[Date Prev][Date Next][Thread Prev][Thread Next][Date Index][Thread Index]

[idn] draft about <draft-ietf-idn-uname-01.txt>



Dear IETF & IDN WG:

Attached is <draft-ietf-idn-uname-01.txt>.

This document add a practical case to indicate that using CNAME to
implement
UNAME is workable for Internet application to fetch a unique name. And
show
it could be treated as a further process of NAMEPREP and it is
compatible with
the IDNA aproach.

Thanks for any suggestion and comment!

Erin Chen
TWNIC
 
Internet Draft                                         Authors: Li Ming TSENG
<draft-ietf-idn-uname-01.txt>                    		  Jan Ming HO
13 Jul 2001                                                      Hua Lin QIAN
Expires 13 Jan 2002					          Kenny HUANG                                                               Editor: James SENG

       Internationalized Domain Names and Unique Identifiers/Names

Status of this Memo

    This document is an Internet-Draft and is in full conformance 
    with all provisions of Section 10 of RFC2026.

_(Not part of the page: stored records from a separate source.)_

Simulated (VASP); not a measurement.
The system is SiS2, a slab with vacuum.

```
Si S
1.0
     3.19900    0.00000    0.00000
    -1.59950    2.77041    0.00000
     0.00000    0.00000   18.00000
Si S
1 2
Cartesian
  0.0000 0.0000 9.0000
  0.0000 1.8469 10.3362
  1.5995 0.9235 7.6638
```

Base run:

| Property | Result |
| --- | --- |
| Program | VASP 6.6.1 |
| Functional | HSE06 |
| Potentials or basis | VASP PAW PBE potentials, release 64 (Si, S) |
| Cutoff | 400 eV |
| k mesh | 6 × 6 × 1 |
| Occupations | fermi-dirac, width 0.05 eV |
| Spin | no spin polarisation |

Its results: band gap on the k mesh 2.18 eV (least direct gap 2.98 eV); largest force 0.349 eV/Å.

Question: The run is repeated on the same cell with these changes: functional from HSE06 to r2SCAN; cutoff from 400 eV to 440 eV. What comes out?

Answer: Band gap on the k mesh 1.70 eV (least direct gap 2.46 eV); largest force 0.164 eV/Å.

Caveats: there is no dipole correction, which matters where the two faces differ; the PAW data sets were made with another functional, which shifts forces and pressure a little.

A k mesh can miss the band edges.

    Internet-Drafts are working documents of the Internet 
    Engineering Task Force (IETF), its areas, and its working 
    groups. Note that other groups may also distribute working 
    documents as Internet-Drafts.

    Internet-Drafts are draft documents valid for a maximum of
    six months and may be updated, replaced, or obsoleted by other
    documents at any time. It is inappropriate to use Internet-
    Drafts as reference material or to cite them other than as
    "work in progress."

    The list of current Internet-Drafts can be accessed at
    http://www.ietf.org/ietf/1id-abstracts.txt

    The list of Internet-Draft Shadow Directories can be accessed at
    http://www.ietf.org/shadow.html


Terminology

The key words "MUST", "SHALL", "REQUIRED", "SHOULD", "RECOMMENDED", and
"MAY" in this document are to be interpreted as described in RFC 2119
[RFC2119].

Abstract

One of the biggest technical challenge of Internationalized Domain 
Names (IDN) is how to determine if the two given domain names matches. 
The current approach to this problem is via a process known as 
[NAMEPREP]. 

This document attempts to describe an alternative view and solution to 
the IDN matching problem. It could be treated as a further process of 
NAMEPREP and it is compatible with the IDNA aproach.

There is a practical case to indicate that using CNAME to implement 
UNAME is workable for Internet application to fetch a unique name.

1. Introduction

The Chinese Domain Name Consortium (CDNC) has taken a very keen 
interest in the IDN, in particular, the uses of chinese script in the 
domain names. CDNC are formed by the regional registries (CNNIC, TWNIC, 
HKNIC and MONIC) and have experimented doing Chinese Domain Names 
System for many months.

The primarily motivation for this proposal is due to the lack of 
support of Traditional and Simplified Chinese in NAMEPREP. See [HAN] 
for a discussion of Traditional/Simplified Han Ideograph problems. 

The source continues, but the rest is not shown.